The ratio decidendi of the judgment is that:
the officers of the Department of Revenue Intelligence though empowered under Section 53 of NDPS Act as officers-in-charge of Police station are not Police officers within the meaning of Section 25 of the Evidence Act; and
the role of such officers affecting arrest or seizure, except in case of Police officers, ends with the disposal of the person arrested and the article seized in the manner provided by Sections 52 and 52A of the NDPS Act.
However, while the questions raised in these petitions were already concluded by a catena of authorities of this court the matter has now been completely set at rest by the law laid down in K. Chandrasekhar v. State of Kerala, AIR 1998 SC 2001, holding as follows:
“The Act was enacted to constitute a Special Police Force in Delhi for the investigation of certain offences in the Union territories and to make provisions for the superintendence and administration of the said force and for the extension to other areas of the powers and jurisdiction of the members of the said force in regard to the investigation of the said offences. Section 2 of the Act entitles the Central Government to constitute such a police force, notwithstanding anything in the Police Act, 1861, to be called the Delhi Special Police Establishment, for the investigation of offences notified under Section 3. The members of the said establishment of or above the rank of Sub Inspector are empowered, subject to any order which the Central Government may make in this behalf, to exercise any of the powers of the Officer-in-charge of the police station in the area in which he is for the time being, and when so exercising such powers shall, subject to any such orders as aforesaid, be deemed to be an officer-in-charge of police station discharging the functions of such officer within the limits of his station. Section 3 empowers the Central Government to specify the offence or offences or classes of offences which are to be investigated by the Delhi Special Police Establishment i.e. C.B.I by issuing notification in the Official Gazette. Under Section 5, the Central Government can extend the powers of Delhi Special Police Establishment to any other party of the country for the investigation of any offences or classes of offences specified in a notification issued under Section 3. Once such an order is made under Sub-section (1) of Section 5, the members of the establishment shall be deemed to be the members of the Police force of the extended area and will be vested with powers, functions and privileges and be subject to the liabilities of a Police officer belonging to that Police force. Under Sub-section (3) thereof, the members of the Delhi Special Police Establishment of or above the rank of Sub Inspector shall also be deemed to be an officer-in-charge of that extended area while exercising such powers. However, in view of Section 6 the powers and jurisdiction conferred under Section 5 can be exercised in the extended area only with the consent of the Government concerned.”

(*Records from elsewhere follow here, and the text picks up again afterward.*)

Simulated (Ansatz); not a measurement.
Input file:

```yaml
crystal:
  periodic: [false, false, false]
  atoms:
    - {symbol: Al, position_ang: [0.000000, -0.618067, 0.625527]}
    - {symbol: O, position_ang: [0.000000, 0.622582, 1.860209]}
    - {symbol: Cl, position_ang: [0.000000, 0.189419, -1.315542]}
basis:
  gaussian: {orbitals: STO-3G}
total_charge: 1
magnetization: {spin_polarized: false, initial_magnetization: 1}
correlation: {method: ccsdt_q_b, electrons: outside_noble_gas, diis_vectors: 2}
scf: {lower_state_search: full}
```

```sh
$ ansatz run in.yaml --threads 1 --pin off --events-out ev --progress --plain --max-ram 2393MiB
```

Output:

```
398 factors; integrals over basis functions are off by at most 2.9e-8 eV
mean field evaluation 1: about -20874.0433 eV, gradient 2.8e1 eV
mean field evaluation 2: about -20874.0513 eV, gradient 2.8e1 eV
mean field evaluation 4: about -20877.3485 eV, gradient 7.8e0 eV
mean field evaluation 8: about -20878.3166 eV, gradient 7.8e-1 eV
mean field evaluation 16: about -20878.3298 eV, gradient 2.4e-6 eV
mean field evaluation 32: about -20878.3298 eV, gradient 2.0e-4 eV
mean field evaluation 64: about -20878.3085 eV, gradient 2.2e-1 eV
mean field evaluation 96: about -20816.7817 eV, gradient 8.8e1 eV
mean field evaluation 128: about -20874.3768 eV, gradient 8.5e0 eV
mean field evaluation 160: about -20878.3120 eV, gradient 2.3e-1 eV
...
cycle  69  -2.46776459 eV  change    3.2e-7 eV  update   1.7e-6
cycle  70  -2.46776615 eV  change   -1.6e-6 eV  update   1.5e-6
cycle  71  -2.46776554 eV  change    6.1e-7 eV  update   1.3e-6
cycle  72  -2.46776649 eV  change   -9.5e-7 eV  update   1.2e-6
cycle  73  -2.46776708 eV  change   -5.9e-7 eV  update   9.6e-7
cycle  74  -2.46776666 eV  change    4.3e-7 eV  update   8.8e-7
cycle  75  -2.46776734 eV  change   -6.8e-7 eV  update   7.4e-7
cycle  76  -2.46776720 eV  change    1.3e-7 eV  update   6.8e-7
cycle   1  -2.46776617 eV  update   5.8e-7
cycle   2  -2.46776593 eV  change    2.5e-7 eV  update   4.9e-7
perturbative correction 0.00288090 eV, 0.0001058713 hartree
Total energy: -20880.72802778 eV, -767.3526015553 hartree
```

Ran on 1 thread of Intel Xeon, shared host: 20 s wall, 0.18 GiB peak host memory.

This is a complete answer to all the grounds of challenge against the prosecution of the petitioners. Moreover, the basic object of Section 5(3) to designating members of the Delhi Special Police Establishment as officers-in-charge of Police station is to enable them to discharge the functions of such post under the Code which otherwise be cannot. These powers, as observed in Karwal’s case (supra) are:
“The power to investigate is to be found in Chapter XIV of the Code which begins with Section 154 and ends with Section 176. The scheme of this Chapter is that the law can be set in motion in regard to a cognizable offence on receipt of information, written or oral, by the officer-in-charge of a police station. Once such information is received and registered. Section 156 empowers any Officer-in-charge of the Police station to investigate the same without any magisterial order. The investigation which so commences must be concluded, without unnecessary delay, by the submission of a report under Section 173 of the Code to the concerned Magistrate in the prescribed form”
So he can register case, investigate it and file police report under Section 173 of the Code, as laid down by a Bench of this court in State v. Rup Lal, 1972 J&K, L.R. 252, holding as follows:
“…….The learned counsel for the accused has not been able to show that any order which may be said to be inconsistent with the Code of Criminal Procedure of the State has been issued by the Central Government. He has also not been able to point out any substantial variation from the normal procedure in regard to the investigation of offences specified under Section 3 of the Act which can be said to imperil the chances of fair and impartial investigation. Further more, according to Section 5(1) of the Code of Criminal Procedure of the State also the investigation by a member of Delhi Special Police Establishment into offences under the Ranbir Penal Code has to be carried on in accordance with the Code of Criminal Procedure of the State. Thus, by a combined operation of Sections 5 and 6 of the Delhi Special Police Establishment Act and Section 5(1) of the Criminal Procedure Code of the State, a member of Delhi Special Police Establishment while performing his functions and exercising his powers with respect to this State becomes subject to the Code of Criminal Procedure of our State, and has to carry on the investigation in accordance with procedure prescribed by the Code. That apart as held in AIR 1967 SC 1266 no person has a vested right in procedure. It may also be mentioned that Section 21 of the Police Act which has been cited by the learned counsel for the accused in support of his contention has very little bearing on the matter.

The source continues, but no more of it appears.